As the Blackhawks continue to look futile with a man advantage, the importance of special teams play when trying to win a Stanley Cup has come into focus for Chicago.
Could the Hawks’ achilles heel – a miserable powerplay – lead to an upset? History shows us it’s the penalty kill that’s more important to postseason success.
To say the Blackhawks have been pathetic on the powerplay lately is an understatement.
Since scoring two powerplay goals in an 8-1 win at Dallas on March 16 (13 games), the Blackhawks have converted only twice in 31 opportunities, and enter Monday’s action ranked 21st in the NHL (15.9 percent).
However, being ranked in the lower half of the league is nothing new to Cup champions.
None of the last four Stanley Cup champions – Los Angeles, Boston, Chicago and Pittsburgh – were ranked in the league’s upper half on powerplay during the regular season of their respective Cup-winning seasons.
- 2012 – Los Angeles – 17th – 16.9%
- 2011 – Boston – 20th – 16.2%
- 2010 – Blackhawks – 16th – 17.7%
- 2009 – Pittsburgh – 20th – 17.2%
As you can see, the success rate varied as did the overall rankings for these teams, but none of them was overwhelming on their powerplay.
Getting something – indeed anything – out of the powerplay at this stage in the season would be a huge positive for the Blackhawks as they chase home-ice throughout the postseason and the Presidents Trophy.
Since the last lockout, though, history shows that a dominant penalty kill is the more important of the two special teams. When we contrast the success these teams had while killing their opponents’ advantage, the theme becomes more clear which special teams unit carries more weight when chasing the Cup.
Here are the last four champions and the current Blackhawks (followed by the number of short-handed goals scored):
- 2013 – Blackhawks – 5th – 85.8% (5 shg)
- 2012 – Los Angeles – 4th – 87.0% (9 shg)
- 2011 – Boston – 16th – 82.6% (11 shg)
- 2010 – Blackhawks – 5th – 85.0% (13 shg)
- 2009 – Pittsburgh – 8th – 82.7% (7 shg)

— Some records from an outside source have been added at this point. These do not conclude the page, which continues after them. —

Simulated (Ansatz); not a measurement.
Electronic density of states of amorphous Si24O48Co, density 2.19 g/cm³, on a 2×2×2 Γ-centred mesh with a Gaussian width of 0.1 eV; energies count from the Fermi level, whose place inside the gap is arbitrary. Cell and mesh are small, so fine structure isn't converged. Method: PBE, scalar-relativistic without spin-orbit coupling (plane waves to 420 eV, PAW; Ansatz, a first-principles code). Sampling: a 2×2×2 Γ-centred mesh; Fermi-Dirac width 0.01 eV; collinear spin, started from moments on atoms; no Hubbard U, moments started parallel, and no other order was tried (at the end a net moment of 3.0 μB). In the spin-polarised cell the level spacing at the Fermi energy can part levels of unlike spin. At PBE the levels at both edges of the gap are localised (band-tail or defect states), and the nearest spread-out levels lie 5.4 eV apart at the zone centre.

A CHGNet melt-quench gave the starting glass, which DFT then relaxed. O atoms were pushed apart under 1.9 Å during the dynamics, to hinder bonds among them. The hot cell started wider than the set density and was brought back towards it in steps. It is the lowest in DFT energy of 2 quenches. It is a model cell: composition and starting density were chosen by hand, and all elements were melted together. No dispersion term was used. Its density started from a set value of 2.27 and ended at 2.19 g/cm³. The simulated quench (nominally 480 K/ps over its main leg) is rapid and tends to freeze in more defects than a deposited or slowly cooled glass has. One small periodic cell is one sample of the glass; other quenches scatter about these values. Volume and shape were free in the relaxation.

If we look back and include the 2007-08 Detroit Red Wings (8th – 84.0% – 5 shg), four of the last five champions have ranked in the league’s top ten in penalty killing. Boston’s 2010-11 season was a true outlier; they were mediocre on both special teams throughout that regular season.
Over the same 13-game stretch of powerplay failure, the Hawks’ penalty kill unit has been exceptional, killing 25 of 26 (96.2 percent).